Dave, you have touched a nerve with this: commission payments is one of my bete noires.

I first formed plans to scrap them at my SaaS company back in 2012 but we were then bought out by a company selling commission management software! My plan was to offer a higher base, put more money into development and offer everyone in the company a quarterly bonus based on growth and customer satisfaction. We did the latter but I didn't have time to do the rest.

I thought this was the right thing to do for a number of reasons.

A sales guy told me he should have a bigger commission slice because without sales there would be no customers. I agreed to double his commission provided he built whatever he sold, provided implementation and support services and collected the money. He declined my offer. My point was that no one team can succeed alone: that needs everybody to their job.

As an avid part-time psychologist, I was very aware of the thinking and research on motivation and the role of reward. Studies repeatedly show that over the time, they are not effective. Commissions are a form of 'extrinsic' motivation, an external stimulus, but studies show 'intrinsic' motivation, drive from within is far more effective. Dave, that goes to the heart of your comment "They didn’t win by removing a commission structure; they won by building real management and leadership." I would argue that removing commissions is an act of real leadership.

My final and most substantive objection is about fairness. Many of the developers, support engineers, bookkeepers marketers in the company worked hard and made great contributions. How come they did this without needing commission to incentivise them? Without their efforts every sales person would fail miserably. Give the sales person a five figure check and the bookkeeper a pat on the back and a few kind words is immoral.

One final word. Commissions go back to the days of piece work, literally paying for each piece manufactured. The idea originated in Ancient Rome; the first mention I can trace is 1495 and it was part of the approach described in Adam Smith's 1776 treatise, "The Wealth of Nations". Smith also introduced the concept of division of labor to the world. It was born in a time of structural social hierarchy, low eduction for most and manual work. That's not today's world.

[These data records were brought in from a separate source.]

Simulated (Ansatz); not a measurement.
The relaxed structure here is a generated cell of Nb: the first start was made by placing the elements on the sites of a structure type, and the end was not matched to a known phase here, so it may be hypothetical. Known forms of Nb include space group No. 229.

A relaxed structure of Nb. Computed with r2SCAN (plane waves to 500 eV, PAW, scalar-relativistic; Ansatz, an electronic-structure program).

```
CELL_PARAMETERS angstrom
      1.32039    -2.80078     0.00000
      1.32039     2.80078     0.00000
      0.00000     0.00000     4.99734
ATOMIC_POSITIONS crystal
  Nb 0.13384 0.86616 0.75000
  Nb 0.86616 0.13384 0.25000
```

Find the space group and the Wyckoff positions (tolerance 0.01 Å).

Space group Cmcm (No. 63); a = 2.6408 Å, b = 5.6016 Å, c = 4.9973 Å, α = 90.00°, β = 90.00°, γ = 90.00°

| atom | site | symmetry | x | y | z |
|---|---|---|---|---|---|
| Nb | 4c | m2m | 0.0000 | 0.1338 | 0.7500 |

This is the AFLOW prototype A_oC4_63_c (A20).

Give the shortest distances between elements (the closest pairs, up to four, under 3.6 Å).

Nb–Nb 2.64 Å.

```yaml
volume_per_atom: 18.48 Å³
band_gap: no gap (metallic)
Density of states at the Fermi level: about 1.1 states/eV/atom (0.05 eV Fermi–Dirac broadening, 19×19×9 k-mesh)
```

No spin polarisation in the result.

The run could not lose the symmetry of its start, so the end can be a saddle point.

Yet we still rely on management practices that go back centuries.

Dave Brock's avatar

There are so many powerful ideas and lessons in this comment David. The one I want to jump on is the fairness question. Nothing we do in B2B selling is something we do by ourselves. We rely on a number of people within our organization to support our efforts, as well as with our customers. Singling out one person to get rewarded seems senseless.

I'm a huge advocate of team and company based bonuses.

The provocative question I didn't attack in this is CEO comp. I'll save that till later ;-)

Donna Smith's avatar

During my career in HR we did ask exiting employees about comp, but to your point, Dave, the feedback I often received and reported is that the employee was leaving because of his or her manager or the organization's leadership.

Charles Green's avatar

Excellent. I happen to think that commission plans are not the best way to go about improving sales. But you are right, getting rid of commission plans by itself is not the solution. The solution is to replace them with something more substantive. Very relevant piece, thank you.